And the commitment I'd make you now: no restructure announcements inside ninety days. If the team hears my name and thinks 'reorg', I've spent my first quarter making everyone update their CV instead of their tickets.

Marking guide

Logic:
People-read before process-change, assumptions quarantined from findings, and the structural move sequenced last WITH the seniors — the plan demonstrates change management rather than describing it. The closing commitment shows the candidate knows what new leaders cost teams.
Resilience:
Taking real ticket shifts invites 'is that the best use of a head-of's time?' — and the dashboards-about-fiction line is the ready answer. Expect the underperformer question next; the inherited-situations framing shows it's already anticipated.
Synthesis:
'Close rather than fix' connects metric design to behaviour — a systems read of support's classic failure. The three-questions device turns fourteen conversations into an instrument, not a listening tour.
Specificity:
Fourteen one-to-ones in a fortnight, three fixed questions, the one metric stopped-being-worshipped, a named likely first fix. Head-of plans live on people texture, and this one carries it throughout.

4. The challenge after any plan: 'Your plan assumes access and goodwill you won't have. What would you actually stop doing?'

Why it's asked: The panel's favourite counterpunch: it attacks the plan's optimism and demands subtraction in one move. Strong candidates concede the constraint honestly, show the plan's load-bearing parts survive it, and produce a real stop-list — because stopping things is the scarcest senior skill.

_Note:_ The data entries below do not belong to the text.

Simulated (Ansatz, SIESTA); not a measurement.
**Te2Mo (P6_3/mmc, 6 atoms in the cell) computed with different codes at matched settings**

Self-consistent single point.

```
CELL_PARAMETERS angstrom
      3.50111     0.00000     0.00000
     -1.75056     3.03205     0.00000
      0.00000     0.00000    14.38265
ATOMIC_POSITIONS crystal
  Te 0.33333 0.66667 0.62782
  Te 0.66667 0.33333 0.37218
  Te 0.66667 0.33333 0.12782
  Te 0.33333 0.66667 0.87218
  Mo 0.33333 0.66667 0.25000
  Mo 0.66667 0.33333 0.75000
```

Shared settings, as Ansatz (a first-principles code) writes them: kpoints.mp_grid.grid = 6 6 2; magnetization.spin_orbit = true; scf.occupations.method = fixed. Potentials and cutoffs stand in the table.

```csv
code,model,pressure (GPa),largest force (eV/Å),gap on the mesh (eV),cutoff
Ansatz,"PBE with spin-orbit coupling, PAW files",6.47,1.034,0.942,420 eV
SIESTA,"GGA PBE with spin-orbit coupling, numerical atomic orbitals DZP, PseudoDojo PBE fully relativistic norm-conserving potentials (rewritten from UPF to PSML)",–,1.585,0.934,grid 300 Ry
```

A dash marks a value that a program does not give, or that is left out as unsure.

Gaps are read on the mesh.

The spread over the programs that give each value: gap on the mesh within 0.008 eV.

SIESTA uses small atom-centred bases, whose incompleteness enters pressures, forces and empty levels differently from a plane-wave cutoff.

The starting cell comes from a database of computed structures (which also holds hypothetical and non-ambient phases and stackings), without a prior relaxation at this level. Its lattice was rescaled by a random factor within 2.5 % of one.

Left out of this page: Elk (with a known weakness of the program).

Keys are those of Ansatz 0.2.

Model answerQ&A defence, finance transformation lead, housing developer

You're right on both counts, so let me take them in order.

On access: the plan's first month assumes the divisional accountants will open their workings to me, and mid-transformation, some won't — I've lived that. So the load-bearing version needs only what nobody can withhold: the ledger itself, the close timetable, and my own attendance at the month-end I'd sit through in week two, wherever it's rockiest. Everything else in month one is enrichment; those three are the plan.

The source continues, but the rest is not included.